[RFC] shrinking rcu_read_lock() scope in d_alloc_parallel()

public inbox for linux-fsdevel@vger.kernel.org
 help / color / mirror / Atom feed

From: Al Viro <viro@zeniv.linux.org.uk>
To: linux-fsdevel@vger.kernel.org
Cc: Linus Torvalds <torvalds@linux-foundation.org>,
	"Paul E. McKenney" <paulmck@kernel.org>,
	Christian Brauner <brauner@kernel.org>, Jan Kara <jack@suse.cz>
Subject: [RFC] shrinking rcu_read_lock() scope in d_alloc_parallel()
Date: Thu, 23 Apr 2026 19:29:17 +0100	[thread overview]
Message-ID: <20260423182917.GP3518998@ZenIV> (raw)
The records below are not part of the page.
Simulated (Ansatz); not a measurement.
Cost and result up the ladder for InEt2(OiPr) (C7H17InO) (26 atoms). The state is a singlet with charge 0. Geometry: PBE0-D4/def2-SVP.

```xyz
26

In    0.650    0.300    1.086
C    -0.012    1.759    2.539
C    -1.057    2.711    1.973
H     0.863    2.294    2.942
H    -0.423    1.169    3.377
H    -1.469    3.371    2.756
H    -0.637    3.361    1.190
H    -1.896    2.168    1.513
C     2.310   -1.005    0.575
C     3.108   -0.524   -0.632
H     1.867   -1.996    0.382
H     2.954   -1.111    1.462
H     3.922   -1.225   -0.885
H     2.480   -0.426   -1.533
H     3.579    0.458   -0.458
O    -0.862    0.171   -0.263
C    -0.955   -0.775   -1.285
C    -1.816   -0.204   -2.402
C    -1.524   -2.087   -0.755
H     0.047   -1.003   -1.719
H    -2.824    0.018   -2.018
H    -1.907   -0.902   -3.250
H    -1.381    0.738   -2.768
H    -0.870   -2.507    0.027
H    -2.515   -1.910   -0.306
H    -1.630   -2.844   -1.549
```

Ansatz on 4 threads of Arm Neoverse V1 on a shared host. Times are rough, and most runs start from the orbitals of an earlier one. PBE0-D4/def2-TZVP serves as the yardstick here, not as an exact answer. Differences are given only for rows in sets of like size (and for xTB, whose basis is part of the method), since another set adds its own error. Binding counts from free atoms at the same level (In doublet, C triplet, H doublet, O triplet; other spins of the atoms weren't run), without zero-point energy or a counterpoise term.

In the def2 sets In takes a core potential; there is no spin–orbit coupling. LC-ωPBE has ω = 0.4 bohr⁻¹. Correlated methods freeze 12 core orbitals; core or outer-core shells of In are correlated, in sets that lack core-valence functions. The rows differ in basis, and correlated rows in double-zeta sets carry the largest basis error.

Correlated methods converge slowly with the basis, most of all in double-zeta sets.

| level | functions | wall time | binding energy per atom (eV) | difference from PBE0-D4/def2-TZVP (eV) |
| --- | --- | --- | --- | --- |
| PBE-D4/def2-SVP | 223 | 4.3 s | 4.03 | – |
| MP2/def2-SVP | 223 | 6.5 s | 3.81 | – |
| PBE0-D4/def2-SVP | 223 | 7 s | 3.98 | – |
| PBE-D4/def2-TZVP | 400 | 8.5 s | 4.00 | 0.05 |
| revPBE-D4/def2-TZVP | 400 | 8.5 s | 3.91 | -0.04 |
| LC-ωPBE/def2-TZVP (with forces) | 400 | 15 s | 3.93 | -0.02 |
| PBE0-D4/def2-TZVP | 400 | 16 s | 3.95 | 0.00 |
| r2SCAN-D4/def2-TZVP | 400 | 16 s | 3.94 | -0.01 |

	While documening rcu_read_lock() uses in fs/dcache.c, I've run
into a fairly opaque one in d_alloc_parallel() and I wonder if we would
be better off reducing that one.

	The current variant serves two purposes.  We start with lookup
in normal hash, and there it puts __d_lookup_rcu() and subsequent
lockref_get_not_dead() into the same RCU read-side critical area.
If no match is found, we proceed to lock the hash chain of in-lookup
hash and scan that for a match.  If we find a match, we want to grab
it and wait for lookup in progress to finish.  Since the bitlock we use
for these hash chains has to nest inside ->d_lock, we need to unlock
the chain first and use lockref_get_not_dead() on the match.  That
has to be done without breaking the RCU read-side critical area, and
we use the same rcu_read_lock() scope to bridge over.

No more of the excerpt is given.